Here’s an interesting problem, you get offered pálinka (Hungarian fruit brandy). If you don’t drink it down, you offend your host. If you do drink it down, your host refills it. If you don’t drink the second one down, you offend your host. If you keep not offending your host, you become very drunk. Your host is pleased.
Most of the nights of my recent trip to Transylvania, we stayed with Hungarian families. They would feed us dinner, breakfast, and pálinka. Since we spent the majority of our days crammed into our little white bus that was driving on winding, bumpy roads, pálinka hangovers weren’t something I was striving for. This meant that dinner (and in some cases, breakfast) became a sort of game to drink as little pálinka as possible without offending my hosts.
Typically, as we pulled up to the neighborhood where we were staying, these kind Hungarians would dash out of their houses with a tray full of pálinka. The etiquette was to leave your bags on the bus, and worry about your accommodations later. First things first.
As a matter of fact, I don’t think I ever took a picture of this ritual because I was too busy drinking.
I’ve seen a lot of pálinka consumed during my time in Hungary, but I typically see it out of legitimate bottles . However, Erdély (the Hungarian name for Transylvania) tends to be rather remote and follow its own rules. I became quite used to drinking házipálinka (homemade pálinka – or Hungarian moonshine). Big unmarked plastic bottles would appear, and the fiery substance would be poured into glasses for the masses.
Most of the time, pálinka is clear and colorless. The homemade stuff tends to be cloudier, and occasionally it’s colored because it has a lot of dark fruit in it. I’ve started to associate color with a lot more fruit flavor and a lot less misery.
Sometimes it was good, and sometimes it was bad. A few batches tasted like battery acid, while others were closer to fruit juice. Some of it burned your throat so bad that you worried about the alcohol content your were feeding to an empty stomach. You may end up too drunk to find your room and you’ll have to sleep with the sheep.
My favorite instance was the aforementioned breakfast incident. There was only one village that we stayed in for two days, and when I went down to the breakfast table the first morning, my roommates and I were offered some pálinka. It was explained that it’s a tradition to have it before your morning coffee as a sort of eye-opener.
My companions politely refused the strong alcoholic beverage and sat down to start eating their bread. The host looked quite disappointed, and I don’t like to ignore local customs, so I stepped up to the plate. I think I was the only one who was warm during that cold rainy morning.

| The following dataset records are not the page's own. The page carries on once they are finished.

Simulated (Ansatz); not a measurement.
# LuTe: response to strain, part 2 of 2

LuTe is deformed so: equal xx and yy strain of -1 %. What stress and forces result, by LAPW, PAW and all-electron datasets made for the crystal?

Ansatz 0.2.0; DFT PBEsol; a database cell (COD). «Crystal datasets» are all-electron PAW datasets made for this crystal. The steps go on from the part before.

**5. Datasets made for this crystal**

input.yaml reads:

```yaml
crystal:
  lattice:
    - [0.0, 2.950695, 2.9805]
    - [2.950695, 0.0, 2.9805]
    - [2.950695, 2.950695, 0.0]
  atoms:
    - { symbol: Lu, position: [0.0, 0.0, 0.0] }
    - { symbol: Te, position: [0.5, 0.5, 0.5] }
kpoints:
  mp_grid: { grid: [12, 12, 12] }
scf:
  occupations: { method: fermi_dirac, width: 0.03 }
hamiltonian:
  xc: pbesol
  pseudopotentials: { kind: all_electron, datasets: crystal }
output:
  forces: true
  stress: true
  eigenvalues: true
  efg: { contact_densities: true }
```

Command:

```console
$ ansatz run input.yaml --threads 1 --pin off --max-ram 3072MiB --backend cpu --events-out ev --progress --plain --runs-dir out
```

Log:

That night, we were sitting around the dinner table and the host pulled out a bottle of wine (after the pálinka of course), and he offered it only to me – he seemed to be used to the refusals from the others. He either thinks of me as a drunk or a polite guest. I believe it’s the second one.
Here’s the moral of the story: when you go to Erdély, you’re going to be offered a lot of pálinka. For God’s sake drink it! Don’t be rude to such kind people. They’ve lived there for over 1000 years, and they understand how to be happy.
Hungarian word of the day:
Pálinka and Házipálinka
You already know the meanings, but I’m concerned about your pronunciation. Pálinka is “PAL (like your friend) eenk – aw”. Házipálinka is the same except “HAS – ee” comes first (just think “has ‘e had his pálinka yet?”).